Undead (but otherwise non-magical) Warlord trying to complete a conquest that death prevented him completing centuries ago.
He doesn't want to ruin anything or kill everyone, he's just extremely ambitious and feels that death shouldn't be the ultimate end of those ambitions.

A rakish rogue who wants to steal the secret of immortality from demon lords & ladies, and share it with his fellow man. To gain favor with their Court of Excess, he commits high-profile robberies of churches; be it their silver candlesticks, or the ornate extravagant coffin made for a recently deceased King. He's willing to kill to make it happen, but only when subtle options are exhausted.
He's the villian because if he somehow succeeds, he will bring a terrible curse upon the world of man by giving them the tainted gift of life. He does not beleive that a demon's immortality differs from a god's, and he is irrevocably wrong.

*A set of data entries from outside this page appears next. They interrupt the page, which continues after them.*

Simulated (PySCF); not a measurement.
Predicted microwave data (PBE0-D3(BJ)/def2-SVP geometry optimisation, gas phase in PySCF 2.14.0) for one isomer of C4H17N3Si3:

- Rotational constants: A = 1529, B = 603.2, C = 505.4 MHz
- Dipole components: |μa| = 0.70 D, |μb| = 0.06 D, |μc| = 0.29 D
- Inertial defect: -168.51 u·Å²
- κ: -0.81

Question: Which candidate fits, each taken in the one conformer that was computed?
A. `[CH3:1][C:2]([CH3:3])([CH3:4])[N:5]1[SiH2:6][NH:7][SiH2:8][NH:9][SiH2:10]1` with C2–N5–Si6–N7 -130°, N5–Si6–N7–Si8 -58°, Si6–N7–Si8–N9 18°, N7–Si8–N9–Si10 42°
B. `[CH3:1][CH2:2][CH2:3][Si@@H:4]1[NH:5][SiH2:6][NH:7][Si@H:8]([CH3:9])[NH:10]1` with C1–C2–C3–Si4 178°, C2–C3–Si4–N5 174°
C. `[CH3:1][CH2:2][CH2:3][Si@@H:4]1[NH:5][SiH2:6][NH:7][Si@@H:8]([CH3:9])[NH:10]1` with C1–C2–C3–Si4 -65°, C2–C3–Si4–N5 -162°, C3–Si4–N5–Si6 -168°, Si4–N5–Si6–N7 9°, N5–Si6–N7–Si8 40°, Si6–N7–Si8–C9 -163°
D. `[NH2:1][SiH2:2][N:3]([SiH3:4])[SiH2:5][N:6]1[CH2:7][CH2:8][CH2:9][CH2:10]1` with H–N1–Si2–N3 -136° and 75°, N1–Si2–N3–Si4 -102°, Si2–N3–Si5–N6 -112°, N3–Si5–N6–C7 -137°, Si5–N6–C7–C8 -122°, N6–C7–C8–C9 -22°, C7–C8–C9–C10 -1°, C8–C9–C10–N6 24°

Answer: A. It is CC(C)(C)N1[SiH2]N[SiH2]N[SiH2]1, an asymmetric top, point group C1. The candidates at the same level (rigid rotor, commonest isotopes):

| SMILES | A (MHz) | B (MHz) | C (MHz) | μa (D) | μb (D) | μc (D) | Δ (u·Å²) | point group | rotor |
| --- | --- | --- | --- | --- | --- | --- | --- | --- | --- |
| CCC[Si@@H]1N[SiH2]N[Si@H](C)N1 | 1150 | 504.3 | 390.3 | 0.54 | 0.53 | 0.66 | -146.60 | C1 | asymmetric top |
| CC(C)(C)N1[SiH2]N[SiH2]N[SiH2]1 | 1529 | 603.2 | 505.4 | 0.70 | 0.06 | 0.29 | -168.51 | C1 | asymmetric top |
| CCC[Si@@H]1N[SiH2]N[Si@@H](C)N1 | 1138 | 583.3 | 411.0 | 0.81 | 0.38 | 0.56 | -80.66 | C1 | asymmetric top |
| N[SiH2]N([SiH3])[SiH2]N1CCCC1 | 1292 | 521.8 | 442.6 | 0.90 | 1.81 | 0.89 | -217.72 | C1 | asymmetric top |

evil short man who wants revenge on everything

Evil non-magical man who wants to see the world burn.

Evil magical man who does horrible things because he desperately wants to save the world from a worse fate only he can see coming.

Will he tell you once with his last breath?

Evil magical woman grew up a child soldier and grew close to one of her brothers-in-arms, until a bandit raid left her at death's door and he was ordered by their commander to leave her behind. He did, extremely reluctantly, but that doesn't matter. The betrayal hurts worse than any scar left behind by arrows.

When he is named commander and has his own army to raise, she'll see to it he feels each and every one of their deaths.

Soldier who kept order amidst growing chaos, was hated by his own people for it, and now has joined with the enemy to enact his revenge upon the masses who scorned him.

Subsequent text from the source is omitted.